In the past, community institutions might have tried to keep such incidents under wraps while quietly doling out punishments. The public had assumed schools that taught Torah values would be free of problems dogging secular institutions; therefore, school administrators feared that scandals would damage the reputation of an institution and harm its enrollment and fundraising efforts.

But in this era of instant communications, keeping incidents under wraps is extremely difficult, if not impossible. Today, Jewish institutions face the challenge of acknowledging and dealing with embarrassing problems when they occur, while trying to maintain their values, integrity and reputations.

Sexual-abuse scandals in the religious world -- such as the accusations that recently resurfaced concerning Rabbi Mattis Weinberg's alleged abuse of students in Yeshivat Kerem in Santa Clara 20 years ago, or the sex-abuse charges brought against Rabbi Baruch Lanner during his tenure at the National Council of Synagogue Youth in New York -- have brought into the open issues that had been previously swept under the rug.

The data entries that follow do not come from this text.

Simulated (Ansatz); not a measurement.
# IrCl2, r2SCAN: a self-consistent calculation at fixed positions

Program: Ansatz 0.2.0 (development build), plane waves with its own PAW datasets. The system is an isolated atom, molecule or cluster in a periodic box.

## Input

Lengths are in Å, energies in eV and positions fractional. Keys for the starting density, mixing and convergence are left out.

Yet how these and others issues are dealt with reveals much about an individual institution and its relationship to students, parents and the community at large.

At Milken, for example, after the school discovered that one student had hacked into another's transcripts, administrators called in the victim's parents and consulted with them on how to deal with the issue. The school assisted the victim and expelled the perpetrator, said a person close to the case who wished to remain anonymous. (Out of concern for the minors involved, The Journal has chosen not to publicize the details of the incident.)

Milken principal Dr. Rennie Wrubel, who declined to comment to The Journal on the incident, then explained to the perpetrator's class the decision to expel the student.

In the other Milken case, where allegations of promiscuity damaged a student's reputation so badly that the pupil left Milken, the school called in Rabbi Ed Feinstein of Valley Beth Shalom to talk to all the classes about the gravity of the situation.

"I told them that they had a responsibility as Jews and as people to speak with gentleness and respect to each other ... because we share a common space," Feinstein said. The principal also spoke to the students and expressed great concern over what happened.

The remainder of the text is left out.